On the surface, based on grades and other technical skills, one wouldn’t think Frank was Big Businessman material. But some people just have that sixth sense, and that’s Frank.

After graduating from high school a year later, we met with him under a guava tree to discuss his ideas.

“I want a stall in the market,” he said.

Of course! The market is one of the biggest businesses around, with a bunch of small vendors selling their wares.

“I want to sell sugar, eggs, rice, oil, and air time,” he said. “And I’ll have a sign. Frank Machalo Enterprises.”

The next step was to discuss a business grant. We had him sketch out his business plan, which he presented to us several days later. His idea was to purchase goods at a wholesale price, repackage them, and sell them for a profit. Pastor Bernard could drive him to Solwezi, where items were cheaper.

Frank signed an official agreement with Zangi officials with a big thumbs up.

Frank was exuberant in his enthusiasm. In fact, he was so exuberant that he didn’t wait to go to Solwezi with Bernard. Instead, he bought his items in Zambezi, proceeding to sell them at a slight markup.

The day before we left, Frank’s business operation was set up. He stood there behind his table, huge grin on his face, giving us the thumbs up.


We returned in April, however, and Frank was despondent.

Unfortunately, he was unable to make the trips to Solwezi to get goods at wholesale prices, which made his business suffer.

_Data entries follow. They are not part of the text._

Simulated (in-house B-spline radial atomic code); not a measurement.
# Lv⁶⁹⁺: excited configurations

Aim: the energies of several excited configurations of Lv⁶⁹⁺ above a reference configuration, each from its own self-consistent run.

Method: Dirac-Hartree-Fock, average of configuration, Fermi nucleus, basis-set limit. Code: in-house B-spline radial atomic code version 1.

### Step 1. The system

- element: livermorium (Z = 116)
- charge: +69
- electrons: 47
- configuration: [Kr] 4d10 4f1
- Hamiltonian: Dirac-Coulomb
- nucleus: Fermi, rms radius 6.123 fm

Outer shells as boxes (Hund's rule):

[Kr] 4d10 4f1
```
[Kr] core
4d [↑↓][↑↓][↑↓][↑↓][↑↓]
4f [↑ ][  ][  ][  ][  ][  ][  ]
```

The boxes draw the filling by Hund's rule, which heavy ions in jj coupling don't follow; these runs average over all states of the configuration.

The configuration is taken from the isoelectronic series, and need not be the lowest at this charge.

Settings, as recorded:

We sat with Frank, this time under a mango tree, and talked about what he needed to do to take his business to the next level.


In August he is prepared to take his first trip to Solwezi, and has incorporated the cost of good transportation into his business plan. And now with a small loan from Zangi, Frank has turned things around.


He taught us not to presume there’s one way to view a dream.